This time last year I was visiting Haiti and my host was Rea Dol and her family, all members of the Lavalas Movement and she herself co-founder of SOPUDEP school. SOPUDEP which created in 2001, is a private non-profit school that exists through the sheer determination of Rea and her colleagues. The school serves the poorest and most vulnerable children of the community of Petion-Ville since 2001. The children who attend SOPUDEP school would never have a chance at an education save for this wonderful project. Most of them also receive their only hot meal every school day through the school’s Hot Lunch Program. Given the latest rise in food prices and the hardship this has caused Haitian families, the Hot Lunch Program is an indispensable component SOPUDEP’s work in the community.
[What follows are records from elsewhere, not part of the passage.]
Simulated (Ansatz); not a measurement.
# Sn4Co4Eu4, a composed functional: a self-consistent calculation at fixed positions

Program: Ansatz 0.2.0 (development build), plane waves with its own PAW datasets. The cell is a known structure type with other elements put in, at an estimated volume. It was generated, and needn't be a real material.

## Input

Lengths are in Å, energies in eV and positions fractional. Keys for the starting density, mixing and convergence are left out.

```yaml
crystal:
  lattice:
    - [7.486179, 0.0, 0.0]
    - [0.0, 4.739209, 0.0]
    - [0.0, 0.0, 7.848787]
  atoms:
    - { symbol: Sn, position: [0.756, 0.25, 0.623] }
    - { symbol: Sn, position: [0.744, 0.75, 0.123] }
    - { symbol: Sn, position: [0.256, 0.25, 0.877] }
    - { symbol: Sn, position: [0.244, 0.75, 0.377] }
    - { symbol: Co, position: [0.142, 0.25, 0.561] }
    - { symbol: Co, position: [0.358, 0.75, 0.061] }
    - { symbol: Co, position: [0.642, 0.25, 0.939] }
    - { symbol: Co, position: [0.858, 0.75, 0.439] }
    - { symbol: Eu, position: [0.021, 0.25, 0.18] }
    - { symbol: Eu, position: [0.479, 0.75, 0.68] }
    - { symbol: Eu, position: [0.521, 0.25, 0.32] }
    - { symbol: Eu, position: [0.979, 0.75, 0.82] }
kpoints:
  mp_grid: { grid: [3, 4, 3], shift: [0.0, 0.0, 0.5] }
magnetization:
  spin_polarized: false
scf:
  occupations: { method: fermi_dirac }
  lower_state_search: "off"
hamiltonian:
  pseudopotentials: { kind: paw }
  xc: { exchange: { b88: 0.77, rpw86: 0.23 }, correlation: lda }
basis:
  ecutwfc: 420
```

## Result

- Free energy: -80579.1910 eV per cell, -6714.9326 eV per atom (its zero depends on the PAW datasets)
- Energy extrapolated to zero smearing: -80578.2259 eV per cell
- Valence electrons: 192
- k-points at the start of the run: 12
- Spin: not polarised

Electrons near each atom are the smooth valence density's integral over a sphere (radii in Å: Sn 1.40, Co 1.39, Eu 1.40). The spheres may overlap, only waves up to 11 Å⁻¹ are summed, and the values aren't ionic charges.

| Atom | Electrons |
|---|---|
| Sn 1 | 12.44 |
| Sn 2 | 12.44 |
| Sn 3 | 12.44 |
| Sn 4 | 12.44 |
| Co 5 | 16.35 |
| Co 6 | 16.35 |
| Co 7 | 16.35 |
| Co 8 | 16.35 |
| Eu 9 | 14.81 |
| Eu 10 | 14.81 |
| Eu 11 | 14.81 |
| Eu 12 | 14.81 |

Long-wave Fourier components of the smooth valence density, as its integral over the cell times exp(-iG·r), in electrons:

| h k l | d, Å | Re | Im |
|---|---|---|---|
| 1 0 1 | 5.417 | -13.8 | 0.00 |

However the school has been the focus of unwanted attention and attempts to close it down by the authorities reminiscent of it’s orginal use during the Duvaliers period between 1956 to 1986, when it was home of a notorious Tonton Macoute, Lionel Woolly, known as “Little Eye, and included a torture chamber.

The school started with 160 children but there are now over 480. Initially it includes a government funding hot lunch programme for students and staff. For many this was their only meal of the day. When President Aristide was outstead in 2004 the programme was ended and the first attacks against the school began by various anti-Aristide and anti-Lavalas militias. Still the school has survived and in March this year the hot meal lunch programme began again.

This is what is happening:

For several months now, a variety of characters have appeared at the school to demand they vacate the premises. Some falsely stated they were descendants of the original owner but mostly it was an attempt to pressure the school by disrupting its normal operation. On Monday July 28, 2008, the Mayor of Petion-Ville, Lydie Clark Parent, delivered an eight (8) day eviction notice to SOPUDEP to vacate their school premises. This action is NOT legal as SOPUDEP has a 12-year lease on the property that expires in 2012. The school’s rights under this contract were ultimately respected by the Mayor’s office and the government of Latortue in 2004-2006 and has subsequently been recognized as valid by the Ministry of Education and the Preval administration.

On Tuesday, August 5, 2008, the SOPUDEP school will begin the procedure to file an injunction against Mayor Lydie Clark Parent and ask the court to uphold their binding 12-year lease at their current location. In an effort to show Mayor Parent and the Haitian court the importance of the SOPUDEP school, they ask that all people of goodwill and solidarity please write a letter expressing their support for the school and its more that 450 students. These letters will be critical to showing the wide-spread support SOPUDEP school has throughout the world in the coming days and weeks. Please take five minutes of your time as soon as possible and help save this wonderful resource for Haiti’s poorest children in Petion-Ville, Haiti by writing a letter on their behalf today!

Who is Lionel Wooley?

Lionel Wooley was an assassin for the regimes of Papa Doc and Baby Doc Duvalier. In exchange for killing opponents of these repressive regimes in Haiti, he was allowed to steal the property of his victims and claim them as his own. In late 2000, Lionel Wooley died in exile in Miami and the government expropriated the properties he had stolen. Most were returned to the surviving members of the original victim’s families but a few had no known descendents. Among these few properties was a dilapidated mansion, burned and pillaged by an angry local community after the departure of Baby Doc. It is situated in the hills of Petion-Ville behind the Montana Hotel .

Who owns the property?

The property passed through Mayor Sulley Guriere of Petion-Ville, to SOPUDEP whose membership actively participates in the National Literacy Project. Although the literacy campaign is designed for adults 30-60, SOPUDEP was deeply affected by the number of school age children who attended classes as well. They were mostly children of the poor whose parents could not afford to send them to school and could not find a place for them in the over crowded classrooms of the already overwhelmed public schools system. For this reason SOPUDEP made a decision to turn the property into a school for the most vulnerable and poor children of Petion-Ville. The SOPUDEP team hired a lawyer and began the legal process for acquiring a long term lease of the property in 2000 as well as restructuring their organization to meet the requirements of the Haitian government to operate the school. SOPUDEP was given a 12-year lease on the property that expires in 2012 and was provided accreditation by the Ministry of Social Affairs and the Ministry of Education to conduct a school at the facility.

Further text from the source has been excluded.